Cardboard Congestion Dies Down, New Glass Recycling Rules

By Brian Indre

NOT AS TIGHT OF A SQUEEZE inside Gordon Road Recycling Center’s cardboard containers post-holiday season, which were overflowing about a month ago. (Photo: News-Press)

A cardboard pile up at the Gordon Road recycling center has more to do with the excesses of the holiday season than negligence on the part of City of Falls Church residents. The City will also soon test out moving glass recyclables from the curb to a central location as it joins the regional effort to dispose of the waste in a more effective manner.

Lonnie Marquetti, the solid waste program manager for the City of Falls Church, said that the amount of cardboard brought in by residents from the holiday season was to blame. Larger than usual cardboard boxes that contained flat-screen TVs and a heavy dosage of Amazon boxes were all part of the overflow and contributed to the stuffed disposal bins.

Marquetti mentions that it is very seldom that there is an issue of overflow in any of the containers at the center, and not a problem with the current capacity. The center was just severely overwhelmed with byproducts of gifts due to the holidays.

“Next year I have made the arrangements for additional hauling services to be able to accommodate the week of Christmas and the week following, so that we don’t experience the same pile up next year,” Marquetti said.

There are currently three 30-yard containers strictly for cardboard, and one marked mixed paper that can also take cardboard at the recycling center, if necessary. The facility gets serviced once a week, and only the containers that are full will need to be hauled off and emptied.

“Nine times out of ten, every week I am pulling all three of the cardboard containers to be emptied,” said Marquetti.

When it comes to cardboard box recycling, it’s imperative that people adhere to the instructions posted on the side of the containers. Also, boxes that are being deposited should be broken down properly in order to help save space for other disposals.

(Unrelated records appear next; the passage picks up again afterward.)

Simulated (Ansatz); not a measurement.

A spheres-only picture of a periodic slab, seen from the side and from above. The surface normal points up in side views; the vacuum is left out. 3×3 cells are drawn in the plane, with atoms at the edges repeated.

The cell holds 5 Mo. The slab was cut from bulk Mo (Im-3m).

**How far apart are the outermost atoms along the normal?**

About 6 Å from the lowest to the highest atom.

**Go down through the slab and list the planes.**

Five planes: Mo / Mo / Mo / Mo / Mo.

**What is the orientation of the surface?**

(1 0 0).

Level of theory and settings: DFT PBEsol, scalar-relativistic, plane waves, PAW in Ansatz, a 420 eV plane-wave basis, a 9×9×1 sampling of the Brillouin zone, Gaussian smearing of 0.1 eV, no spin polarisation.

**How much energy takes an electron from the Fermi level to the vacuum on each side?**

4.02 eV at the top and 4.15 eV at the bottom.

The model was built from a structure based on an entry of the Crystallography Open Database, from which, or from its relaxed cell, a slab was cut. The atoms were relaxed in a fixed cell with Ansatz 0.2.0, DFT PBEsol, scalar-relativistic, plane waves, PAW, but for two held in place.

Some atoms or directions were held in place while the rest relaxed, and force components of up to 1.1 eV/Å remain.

“If you were to go to the recycling center on the day before it is serviced, which is on Thursdays, all three cardboard containers will appear full. But often times, people don’t break down their boxes or check all the slots amongst the containers for available room and then leaving them on the ground which is not allowed,” Marquetti explained.

Marquetti emphasized that there is plenty of capacity for normal weekly recycling loads at the center, and from here going forward the appropriate measures will be taken in order to be ready for the influx of product coming in over the holiday season.

As tempting as it may be to leave recyclables on the ground if a bin appears full, doing so is strictly prohibited, per Marquetti, who instructs those who do observe improper disposal of cardboard to call the solid waste hotline that is listed on signs at the recycling center.

The newest member of the “Purple Can Club” is the City of Falls Church, as well. According to the City website, starting on Feb. 19, the City will launch its pilot program and will request that residents stop placing glass bottles and jars in their curbside recycling bins.

Those who do wish to recycle glass will need to deposit it at the purple bin located at the Gordon Rd. facility. Otherwise, residents have the option of putting their glass recyclables in the trash. Condominium and apartment tenants should consult their property management group about their own disposal methods.